2.1 Jaro-Winkler Distance

Jaro-Winkler distance is a metric for measuring string similarity which gives preference to strings that match from the beginning of the string. The score is normalized to be between 0 and 1 with a score of 1 representing an exact match and a score of 0 representing a lack of any similarity. For example “Puffins” and “Muffins” have a Jaro-Winkler distance of 0.90 whereas “Puffins” and “Puffing” have a distance of 0.94. Note that each pair of words are the same except for one letter though the second set of words has a higher score because the beginning of the strings match.

2.2 Sorting Matches

Scopus id matches that have a Jaro-Winkler distance greater than or equal to 0.95 are considered correct matches. Matches that have a distance lower than 0.95 are considered uncertain matches and are analyzed further in step 3. When multiple Scopus ids are matched to a single name and they all have a distance that is greater or equal to 0.95 then these matches are considered duplicate matches and are analyzed further in step 4.

3. Analyzing Uncertain Matches

The matches that failed to meet the Jaro-Winkler distance threshold are further processed by comparing data obtained from Scopus to the HR data. First matches with a Jaro-Winkler distance that is less than 0.90 are removed since their score is low enough that it can be assumed that there is no match. These matches are removed because the Jaro-Winkler distance is too low for the names to actually be a match and if every potential match were to be processed in this step then the weekly Scopus API quota would be exceeded. Next there is a comparison between the researchers department and subject area data from Scopus. If the match still isn’t certain then there is a comparison between the researchers name and name variants present on Scopus. If there is no match for department info or name variants then the match is stored in a file called no_matches_clean.csv so that it can be manually verified if needed. The comparison against name variants on Scopus is left to the end since many researchers do not have name variants present on their profile and it was found that comparing subject area data first was more effective.

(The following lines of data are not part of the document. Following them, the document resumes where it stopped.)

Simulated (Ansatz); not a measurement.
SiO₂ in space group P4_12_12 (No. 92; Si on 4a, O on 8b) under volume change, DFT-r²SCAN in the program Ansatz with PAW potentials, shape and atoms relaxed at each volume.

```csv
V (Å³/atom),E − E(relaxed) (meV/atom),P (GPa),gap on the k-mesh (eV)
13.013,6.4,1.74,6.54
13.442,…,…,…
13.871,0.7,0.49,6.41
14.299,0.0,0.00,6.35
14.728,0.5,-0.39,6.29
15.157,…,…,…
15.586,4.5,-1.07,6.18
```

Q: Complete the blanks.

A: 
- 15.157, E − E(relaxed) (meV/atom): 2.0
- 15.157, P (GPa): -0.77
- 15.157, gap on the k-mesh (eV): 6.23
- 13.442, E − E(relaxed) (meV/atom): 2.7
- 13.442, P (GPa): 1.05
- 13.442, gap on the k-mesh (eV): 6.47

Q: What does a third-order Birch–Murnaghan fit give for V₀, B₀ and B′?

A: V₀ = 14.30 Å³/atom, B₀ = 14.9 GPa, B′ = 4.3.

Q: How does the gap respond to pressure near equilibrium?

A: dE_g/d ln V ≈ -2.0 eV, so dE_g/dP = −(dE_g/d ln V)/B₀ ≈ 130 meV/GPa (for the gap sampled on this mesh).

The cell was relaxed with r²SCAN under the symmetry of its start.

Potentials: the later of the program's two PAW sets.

4. Analyzing Duplicate Matches

The researchers that have been matched to more than one Scopus Id are processed further in a similar way as the uncertain matches in step 3. First there is a comparison between department and subject area data obtained from Scopus. If one of the potential matches is found to match the subject areas while the others do not then that match is stored in a CSV file. If one match is not more certain from the others then the Scopus id with the highest h-index is considered the primary id while the other ids are attached to the profile as “extra ids”.

4.1 Extra Scopus Ids

Some researchers have multiple Scopus ids attributed to them due to how Scopus attributes data to researchers. Scopus ids are system generated and therefore if a researcher publishes under different name variations or the researcher has published with different university affiliations then there is a chance they will have multiple Scopus ids. In order to present the most relevant data the Scopus id with the highest 5-year h-index is chosen as the id whose data is displayed on the innovation dashboard.

5. Storing Matched Data

Researchers whose Scopus id’s were identified in steps 2-4 have their data stored in the “researcher_data” table of the PostgreSQL database. Researchers who were found to have multiple scopus ids have their extra ids stored in the database as well. Any data where Scopus id’s were manually matched to a researcher's data are also stored in the database at this point.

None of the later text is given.